I recently attended a gig by British singer, Billy Bragg, and whist watching his gig and hearing his impassioned political speeches in-between songs, and the blatant political nature of his songs, I began thinking about this interview and what I was going to ask you; and I realised that the political focus of your cultural work, its insight, and the publicising of politics in our everyday lives is so important if we are all to understand how we can be involved in making a difference.To what degree do you personally feel that cultural political action, such as song-writing or producing cartoons can be important as a form of education, consciousness raising and activism?How important to you is it that you wear your politics on your sleeve and reference them within your strips?
Would DTWOF exist without your political conscious? It's funny that you mention Billy Bragg, because when people ask me this question about politics I often cite something he once said. He was asked if he considered his singing a form of activism, and he said no, he considered it "entertaining the troops." And I've always felt that way about what I do. I don't consider my strip a form of political action, but my hope is that it's a kind of amusement or solace for the people out there actually working on all the issues I try to touch on in my cartoons.
Your work is often celebrated and featured within queer comic collections, conventions and exhibits. How important to you is the queer focus of your work, and your ability to speak about, publicise and politicise queer issues and to depict the realities, truths and lived lives of queer people within your work?
Was it evident to you from an early stage in your art career that you were going to work with and depict queer lives in your work? Has your sexuality always informed your work?
Oh, yeah, absolutely. I'm all about being a big queer. And I have been ever since I drew my first Dyke to Watch Out For in 1982.
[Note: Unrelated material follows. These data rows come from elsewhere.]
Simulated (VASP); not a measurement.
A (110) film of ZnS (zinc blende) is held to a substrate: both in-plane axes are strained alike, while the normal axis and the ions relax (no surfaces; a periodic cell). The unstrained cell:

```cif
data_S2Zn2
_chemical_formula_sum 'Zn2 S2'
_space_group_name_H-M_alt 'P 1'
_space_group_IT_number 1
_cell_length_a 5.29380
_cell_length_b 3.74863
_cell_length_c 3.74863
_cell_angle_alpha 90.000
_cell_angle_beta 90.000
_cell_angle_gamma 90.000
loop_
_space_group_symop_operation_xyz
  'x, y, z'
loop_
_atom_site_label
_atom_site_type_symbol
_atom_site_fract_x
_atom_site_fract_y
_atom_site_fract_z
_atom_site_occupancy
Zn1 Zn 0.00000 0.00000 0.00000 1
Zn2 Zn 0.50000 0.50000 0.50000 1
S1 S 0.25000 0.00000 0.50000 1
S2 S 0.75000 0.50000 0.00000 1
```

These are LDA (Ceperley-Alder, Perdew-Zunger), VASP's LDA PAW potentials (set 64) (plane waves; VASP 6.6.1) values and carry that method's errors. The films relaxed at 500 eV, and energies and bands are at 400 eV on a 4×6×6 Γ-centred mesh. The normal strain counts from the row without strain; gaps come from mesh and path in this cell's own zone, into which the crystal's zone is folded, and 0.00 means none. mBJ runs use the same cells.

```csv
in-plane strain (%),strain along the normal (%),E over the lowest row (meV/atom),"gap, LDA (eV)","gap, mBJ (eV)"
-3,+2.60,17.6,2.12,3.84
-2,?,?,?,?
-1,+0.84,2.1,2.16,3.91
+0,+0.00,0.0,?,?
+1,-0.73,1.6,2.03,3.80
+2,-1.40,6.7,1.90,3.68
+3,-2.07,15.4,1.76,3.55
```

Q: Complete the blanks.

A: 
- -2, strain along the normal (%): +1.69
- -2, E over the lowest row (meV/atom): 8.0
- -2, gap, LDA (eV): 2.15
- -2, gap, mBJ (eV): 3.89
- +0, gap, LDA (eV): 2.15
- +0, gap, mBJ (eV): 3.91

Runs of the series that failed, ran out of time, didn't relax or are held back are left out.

Is there much of a queer comics and comics-creators “community” in the US?
Yeah, there is. It used to be quite small, and I knew everyone. Now there's all kinds of people doing it. There's a great organization called Prism that's a wonderful clearinghouse for LGBT comics.
Due to the way you focus on and depict current (political and social) events within your strips, is it important to you that the strips are serialised & published in US newspapers so that you can take advantage of the ‘timing’ and ‘immediacy’ of this print medium so that your strips are most relatable and accurate in such a changing climate, and thus most appreciated?
How has the advent of online web-publishing of your strips during your career and time with DTWOF affected the way people can access your work, and the way in which they can relate to it?
Lemme tell ya, the newspapers are starting to languish a bit. I've gotten dumped by a bunch recently, some more have folded. So I've been investing a lot of effort in my website. I want to continue making sure that the strip is available to people, and this seems like the way to go. I also love the immediacy of the web. With newspapers, they often don't publish my strips for several weeks after I've sent them out, by which point they're old news.
By collecting your strips in book collections months/years down the line, do you ever fear that the strips may lose some of their political relevance?
Yeah, that's a risk. But I think of the strip as a chronicle of my generation, and it's important to me to document as many twists and turns of the zeitgeist as I can.
In terms of feedback that you receive, is the political element of your strips what most people respond to though when reading your work; or is it the case that the characterisation, the relationships and interconnectedness of the plots and characters that drives peoples dedication to your work - and thus buy and read and love your books time and time again years after the initial strips were published?
The feedback tends to be much more about the characters.
I recently read about the censorship that you have to use when you submit work to newspapers, you wrote, of the idea of potentially emailing subscribers a version of the DTWOF strips that, ‘I could leave all the swear words in, and even have the occasional frontal nudity. Instead of the #‰&*‚s and artful drapery that I employ in the newspaper versions.’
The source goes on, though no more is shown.